The "proponent of evidence bears the burden of establishing relevance and admissibility." Edry v Adelman, 486 Mich 634, 639; 786 NW2d 567 (2010). Evidence offered pursuant to 768.27a is presumed relevant. People v Pattison, 276 Mich App 613, 620-621; 741 NW2d 558 (2007). Before a court is required to engage in the fact-finding analysis under MRE 403, defendants are required to overcome this presumption by establishing the irrelevance or overwhelming prejudice of this evidence. Watkins, 491 Mich at 486-487. Defendant failed to do so. Although the instant victim is of the opposite gender than the prior victims, all the victims were minors near the same age. Further, defendant's prior CSC convictions involve the same class of conduct as his alleged conduct in the instant case. Defendant's past and present sexual offenses against minors also occurred at times when defendant was intoxicated. Accordingly, because defendant failed to rebut the presumption of admissibility, MRE 403 balancing was not required.

III. JUROR QUESTIONS

Defendant next argues that the court violated defendant's constitutional rights by allowing jurors to submit questions to witnesses during trial. Here, defendant's counsel agreed that the court's jury instructions were sufficient, and those instructions informed the jury that they had the right to ask questions of the witnesses. Thus, defendant affirmatively waived any error. People v Loper, 299 Mich App 451, 471-472; 830 NW2d 836 (2013).

IV. EVIDENTIARY RELEVANCE

Defendant claims that the trial court erred in preventing him from asking the victim's brother during cross-examination about the identity of the person who purchased the cocaine that was being used on the premises at the time of the incident. We disagree. The court's decision to admit or exclude evidence during a trial is reviewed for an abuse of discretion, which occurs when the decision is outside the range of principled outcomes. People v Malone, 287 Mich App 648, 661; 792 NW2d 7 (2010). Legal error necessarily constitutes an abuse of discretion. Gentris v State Farm Mut Auto Ins Co, 297 Mich App 354, 364; 824 NW2d 609 (2012). "Whether a defendant's right to present a defense was violated by the exclusion of evidence is a constitutional question that this Court reviews de novo." People v Mesik (On Reconsideration), 285 Mich App 535, 537-538; 775 NW2d 857 (2009).

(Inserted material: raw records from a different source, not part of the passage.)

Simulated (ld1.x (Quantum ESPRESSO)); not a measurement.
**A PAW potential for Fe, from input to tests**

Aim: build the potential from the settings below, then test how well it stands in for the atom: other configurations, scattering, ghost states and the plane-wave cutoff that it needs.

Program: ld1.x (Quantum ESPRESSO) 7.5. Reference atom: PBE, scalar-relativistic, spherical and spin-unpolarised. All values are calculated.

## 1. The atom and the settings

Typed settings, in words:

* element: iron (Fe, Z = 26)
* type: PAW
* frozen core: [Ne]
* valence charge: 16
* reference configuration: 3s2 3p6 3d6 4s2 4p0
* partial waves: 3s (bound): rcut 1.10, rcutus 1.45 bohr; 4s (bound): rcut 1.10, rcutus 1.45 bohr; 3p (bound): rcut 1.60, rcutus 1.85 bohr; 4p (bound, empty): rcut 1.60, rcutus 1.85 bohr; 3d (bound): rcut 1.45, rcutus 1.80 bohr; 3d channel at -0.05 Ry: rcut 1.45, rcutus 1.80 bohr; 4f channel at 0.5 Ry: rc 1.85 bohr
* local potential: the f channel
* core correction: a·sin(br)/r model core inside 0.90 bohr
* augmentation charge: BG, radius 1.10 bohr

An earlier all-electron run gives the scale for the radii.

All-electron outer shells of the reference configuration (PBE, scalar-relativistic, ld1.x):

During trial, the victim's brother stated, "We were doing what I thought was to be cocaine, I guess." The court intervened during questioning when defense counsel asked the victim's brother whether he purchased the cocaine. The court appeared concerned about the victim potentially incriminating himself, particularly after plaintiff could not guarantee that the witness would be given immunity from potential criminal prosecution if he admitted to buying cocaine. Defendant contended that the evidence was relevant because it would establish how the cocaine came to be in the home, which could explain how it came to be planted on defendant's person. The court instructed the victim's brother that he had to testify regarding who used and possessed the cocaine because plaintiff offered immunity for those potential charges. However, because plaintiff could not give the victim's brother immunity for buying drugs, the court informed him of his right against self-incrimination. The court also prohibited plaintiff from insinuating in any way that defendant brought the cocaine to the residence because defendant would not be able to attack such an insinuation without referencing the buyer of the drugs. Subsequently, the victim's brother testified that defendant did not bring the cocaine to the residence. The victim's brother further claimed that he did not witness defendant use cocaine or any other drug at that time.

Under our federal and state constitutions, due process requires "that criminal defendants be afforded a meaningful opportunity to present a complete defense." People v Aspy, 292 Mich App 36, 49; 808 NW2d 569 (2011). Our Supreme Court recognized that the weight of evidence supporting a defendant's defense must be decided by the jury. People v Likine, 492 Mich 367, 407; 823 NW2d 50 (2012). However, the due process right to present a defense is not absolute. People v Hayes, 421 Mich 271, 279; 364 NW2d 635 (1984). The defendant must comply with all established rules of evidence and procedure that are "designed to assure both fairness and reliability in the ascertainment of guilt and innocence." Id. (internal quotation marks and citation omitted). And the defendant may only submit evidence in support of a defense it the evidence is both relevant and admissible. People v Hackett, 421 Mich 338, 354; 365 NW2d 120 (1984).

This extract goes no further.